Ofgem has confirmed a £277.5 million cut to National Grid's gas transmission price control allowance.
The reduction will be made after planned works to upgrade the transmission network to provide capacity at the Fleetwood entry point were scrapped.
National Grid's obligation to provide this capacity was originally triggered by bids for national transmission system entry capacity in September 2006. However, the buyer, a gas shipper called Canatxx, no longer has a right to the capacity after it defaulted on payments.
National Grid later offered the entry capacity at auctions to other parties, at which point another gas shipper successfully bid for 350 GWh/day at Fleetwood for use in one quarter of 2025.

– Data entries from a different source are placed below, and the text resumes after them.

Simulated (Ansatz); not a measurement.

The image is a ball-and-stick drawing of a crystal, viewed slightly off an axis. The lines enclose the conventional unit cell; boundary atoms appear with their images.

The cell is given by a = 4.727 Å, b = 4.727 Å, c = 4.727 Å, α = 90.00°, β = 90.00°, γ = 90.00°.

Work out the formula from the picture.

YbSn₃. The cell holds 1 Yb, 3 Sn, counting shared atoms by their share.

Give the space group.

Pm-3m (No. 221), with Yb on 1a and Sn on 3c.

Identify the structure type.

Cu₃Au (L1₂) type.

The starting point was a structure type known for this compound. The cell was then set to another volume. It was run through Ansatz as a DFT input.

Nevertheless, the gas transmission owner doesn't expect to incur any further expenditure on infrastructure upgrades for the entry point in the current price control, allowing Ofgem to push ahead with the spending allowance reduction.
Ofgem announced its "minded-to" decision on the £277.5m cut in March this year. It had previously issued notification of its intention to review the National Grid's Fleetwood obligations in November 2016 as part of a mid-regulatory period review of network allowances.
National Grid said it had nothing to add to its statement issued at the end of last year, which said a spending allowance reduction "had been anticipated" and was "in line with expectations" at the company.
The mid-period review for gas transmission also hit National Grid with a £168.8m claw-back for costs associated with the construction of a new high pressure gas pipeline in Avonmouth.
This reduction was confirmed in February this year.